This is pretty standard. We define the name and version of the module and check if the module is of a certain type.

We have now successfully built an automated swap module. The next step is to test the module.

Testing the module

First, we will create a new .t.sol file with the following content:

// SPDX-License-Identifier: MIT
pragma solidity ^0.8.23;
 
import { Test } from "forge-std/Test.sol";
import {
    RhinestoneModuleKit,
    ModuleKitHelpers,
    ModuleKitUserOp,
    AccountInstance,
    UserOpData
} from "modulekit/ModuleKit.sol";
import { MODULE_TYPE_EXECUTOR } from "modulekit/external/ERC7579.sol";
import { AutoSwapExecutor } from "src/AutoSwapExecutor.sol";
import { IERC20 } from "forge-std/interfaces/IERC20.sol";
 
address constant WETH = 0xC02aaA39b223FE8D0A0e5C4F27eAD9083C756Cc2;
address constant USDC = 0xA0b86991c6218b36c1d19D4a2e9Eb0cE3606eB48;
 
contract AutoSwapExecutorTest is RhinestoneModuleKit, Test {}

In this file, we import the necessary modules and contracts, and define the AutoSwapExecutorTest contract. We also define the WETH and USDC addresses, which we will use in the tests. These are the tokens that we will swap between.
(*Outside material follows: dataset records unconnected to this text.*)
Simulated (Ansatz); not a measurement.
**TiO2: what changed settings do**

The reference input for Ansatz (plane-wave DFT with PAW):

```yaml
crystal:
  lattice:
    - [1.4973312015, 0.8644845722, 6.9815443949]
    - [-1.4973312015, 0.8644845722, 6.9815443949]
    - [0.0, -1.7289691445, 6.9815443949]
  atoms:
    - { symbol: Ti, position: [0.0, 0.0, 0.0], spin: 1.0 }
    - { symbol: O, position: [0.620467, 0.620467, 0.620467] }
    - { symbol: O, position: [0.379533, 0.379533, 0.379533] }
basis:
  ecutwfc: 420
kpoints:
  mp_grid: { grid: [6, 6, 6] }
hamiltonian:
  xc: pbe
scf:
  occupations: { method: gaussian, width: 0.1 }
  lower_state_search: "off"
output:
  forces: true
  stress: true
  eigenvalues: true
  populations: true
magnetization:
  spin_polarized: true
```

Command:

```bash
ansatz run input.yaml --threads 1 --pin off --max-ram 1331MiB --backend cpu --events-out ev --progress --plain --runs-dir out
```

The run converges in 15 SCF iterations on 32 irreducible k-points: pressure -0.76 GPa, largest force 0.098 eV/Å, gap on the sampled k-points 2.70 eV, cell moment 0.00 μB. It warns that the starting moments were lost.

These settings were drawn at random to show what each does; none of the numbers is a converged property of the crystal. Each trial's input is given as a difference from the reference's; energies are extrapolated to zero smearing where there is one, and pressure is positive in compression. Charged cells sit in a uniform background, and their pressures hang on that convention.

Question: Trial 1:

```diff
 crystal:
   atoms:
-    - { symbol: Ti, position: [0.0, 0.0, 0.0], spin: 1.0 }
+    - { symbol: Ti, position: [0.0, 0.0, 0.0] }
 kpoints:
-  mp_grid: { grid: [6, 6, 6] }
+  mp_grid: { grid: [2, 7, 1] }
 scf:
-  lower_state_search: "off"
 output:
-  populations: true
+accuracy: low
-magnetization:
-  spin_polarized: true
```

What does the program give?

Next, we will set up the test:

...
 
contract AutoSwapExecutorTest is RhinestoneModuleKit, Test {
    using ModuleKitHelpers for *;
    using ModuleKitUserOp for *;
 
    // Account and modules
    AccountInstance internal instance;
    AutoSwapExecutor internal executor;
 
    // Tokens to swap betweem
    IERC20 usdc = IERC20(USDC);
    IERC20 weth = IERC20(WETH);
 
    // Foundry fork id for fork testing
    uint256 mainnetFork;
 
    // Executor job id
    uint256 jobId;
 
    function setUp() public {
        // Create the fork
        string memory mainnetUrl = vm.envString("MAINNET_RPC_URL");
        mainnetFork = vm.createFork(mainnetUrl);
        vm.selectFork(mainnetFork);
        vm.rollFork(19_274_877);
 
        // Initialize the RhinestoneModuleKit
        init();
 
        // Create the executor
        executor = new AutoSwapExecutor();
        vm.label(address(executor), "AutoSwapExecutor");
 
        // Label tokens
        vm.label(WETH, "weth");
        vm.label(USDC, "usdc");
 
        // Create the account and deal tokens
        instance = makeAccountInstance("Account");
        vm.deal(instance.account, 10 ether);
        deal(address(usdc), instance.account, 10 ether);
 
        // Create the execution data to initialize the executor
        bytes memory executionData = abi.encode(address(usdc), address(weth), 1 ether, uint160(0));
 
        // Install the executor
        instance.installModule({
            moduleTypeId: MODULE_TYPE_EXECUTOR,
            module: address(executor),
            data: abi.encode(uint48(1 days), uint16(10), uint48(0), executionData)
        });
    }
}

We use the ModuleKitHelpers and ModuleKitUserOp to help with the integration testing. We also define the instance and executor variables, which we will use in the tests. We also define the usdc and weth variables, which we will use to interact with the tokens. We define the mainnetFork variable, which we will use to create a fork for testing as well as the jobId variable to keep track of the execution job ids we create.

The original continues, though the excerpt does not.